The speech before a prime-time audience will introduce Ryan, a Republican from Wisconsin and the House Budget Committee chairman, to many voters. Despite his star status among Republicans in Washington, polls indicate that large numbers of voters still have little sense of him. In the prepared remarks, he also reprised two central Republican campaign pledges: to repeal the Obama administration’s healthcare law and to generate 12 million new jobs over the next four years.

The language on the budget will be familiar to those who have followed Ryan in recent years, as it repeats the sometimes apocalyptic warnings that have accompanied his budget plans. He often has said that the U.S. risks economic disaster if the government fails to dramatically curb its spending and reduce the national debt.

Those warnings have made him a leading figure in the Republican Party and the intellectual leader of its congressional wing.

But Ryan’s calls to balance the budget carry considerable risk for him as well. His own budget plan, according to the nonpartisan Congressional Budget Office, would not balance for at least 28 more years, keeping the federal budget in the red until Mitt Romney is in his early 90s. Even that would happen only if Ryan could find some $5 trillion in new revenue to offset large new tax cuts that his budget includes. In the two years since he announced the plan, he has not specified what any of those new taxes would be.

Romney, the party’s presidential nominee, has offered a similar budget plan, also including large new tax cuts and also promising to find unspecified offsets for them.

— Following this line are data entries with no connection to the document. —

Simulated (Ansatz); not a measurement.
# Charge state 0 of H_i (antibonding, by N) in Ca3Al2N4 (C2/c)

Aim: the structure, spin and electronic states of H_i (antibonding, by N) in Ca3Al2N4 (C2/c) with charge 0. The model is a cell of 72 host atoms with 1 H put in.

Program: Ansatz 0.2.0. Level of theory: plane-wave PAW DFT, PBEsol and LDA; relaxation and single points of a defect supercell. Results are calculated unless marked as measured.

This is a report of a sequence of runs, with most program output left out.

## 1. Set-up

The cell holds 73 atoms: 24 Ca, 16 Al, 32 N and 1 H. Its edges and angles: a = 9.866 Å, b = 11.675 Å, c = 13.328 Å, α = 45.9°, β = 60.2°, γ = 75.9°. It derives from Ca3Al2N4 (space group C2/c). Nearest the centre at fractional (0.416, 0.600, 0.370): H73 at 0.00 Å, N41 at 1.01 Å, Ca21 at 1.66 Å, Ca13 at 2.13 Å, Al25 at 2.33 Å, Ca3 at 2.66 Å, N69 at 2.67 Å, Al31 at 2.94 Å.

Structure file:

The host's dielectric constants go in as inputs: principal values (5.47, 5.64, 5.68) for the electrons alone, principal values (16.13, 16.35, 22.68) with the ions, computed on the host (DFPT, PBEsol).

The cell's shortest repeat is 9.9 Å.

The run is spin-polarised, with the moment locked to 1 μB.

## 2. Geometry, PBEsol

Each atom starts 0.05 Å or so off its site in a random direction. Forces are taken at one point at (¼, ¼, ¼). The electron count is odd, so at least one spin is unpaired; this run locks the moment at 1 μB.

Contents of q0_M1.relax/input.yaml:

In the hours leading up to his speech, Democrats were already making the case that those budget plans would harm the middle class in order to provide new tax cuts. “The fundamental choice they make with the Romney-Ryan budget is another round of windfall tax cuts for the very wealthy -- for people like Mitt Romney -- at the expense of everything and everyone else,” Rep. Chris Van Hollen of Maryland, Ryan’s Democratic counterpart on the budget committee, told reporters Wednesday.